In Beijing’s latest attempt to stop the bleeding of its struggling economy, the Chinese yuan was devalued by 1.9% against the U.S. dollar, the steepest decline in greater than 20 years. One direct result of the devaluation is that Chinese-made goods will immediately become less expensive for foreign buyers. The big winners: China’s domestic smartphone brands. The big loser: Apple. In fact, the yuan devaluation caused Apple stock to fall as many financial analysts predict that iPhone prices will rise in China, one of Apple’s core markets.
Presently, Xiaomi is China’s leading smartphone manufacturer. Conversely, Apple dominates the “higher end” of the market, with iPhone prices much greater than Chinese smartphones.
Abe Eshkenazi, chief executive officer of APICS, a supply-chain industry trade group, stated that as a result of the yuan devaluation, “Chinese consumers and businesses will seek more domestic suppliers rather than now more expensive imported goods. This could be a China re-shoring trend.” In fact, the yuan devaluation will directly lower production costs at factories across China and will produce a financial boost to Chinese company exporters. As a result, Chinese products can be priced lower, the companies will experience less exchange loss and overseas revenue will be greater when calculated against the yuan.

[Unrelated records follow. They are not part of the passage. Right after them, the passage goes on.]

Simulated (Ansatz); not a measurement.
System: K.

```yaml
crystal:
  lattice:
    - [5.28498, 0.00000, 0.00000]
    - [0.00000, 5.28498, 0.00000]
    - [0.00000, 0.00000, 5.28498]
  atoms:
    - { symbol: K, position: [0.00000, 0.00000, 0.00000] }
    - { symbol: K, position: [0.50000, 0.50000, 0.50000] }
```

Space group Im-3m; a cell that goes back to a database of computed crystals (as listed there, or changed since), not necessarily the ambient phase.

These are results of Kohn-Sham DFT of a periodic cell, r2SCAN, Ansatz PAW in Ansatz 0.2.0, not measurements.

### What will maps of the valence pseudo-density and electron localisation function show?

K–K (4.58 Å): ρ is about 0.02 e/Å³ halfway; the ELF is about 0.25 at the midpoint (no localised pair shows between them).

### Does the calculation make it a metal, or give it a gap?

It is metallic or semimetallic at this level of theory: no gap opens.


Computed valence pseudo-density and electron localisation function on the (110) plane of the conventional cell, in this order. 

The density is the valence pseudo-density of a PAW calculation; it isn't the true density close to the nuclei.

Apple’s Chinese smartphone rivals will get a double boost as their revenue from overseas will increase and the cost of iPhones will likely increase, possibly deterring consumers from purchasing the already expensive product. Xiang Ligang, chief executive of Chinese telecommunications industry website cctime.com stated that, “Chinese tech companies across sectors are all pushing out into the world. The yuan devaluation will make these products that much more competitive overseas.” Arthur Liao, a financial analyst with Taiwanese bank Fubon echoed these sentiments stating that, “China’s sudden devaluation confirmed market concerns over China’s economic growth. [Analysts] expect weaker consumer demand for iPhones in China, and Apple may raise its product prices later if China continues to devalue its currency.”
Whether the yuan devaluation salvages the Chinese economy remains to be seen, but it is clear that Chinese manufacturers will benefit in the short term.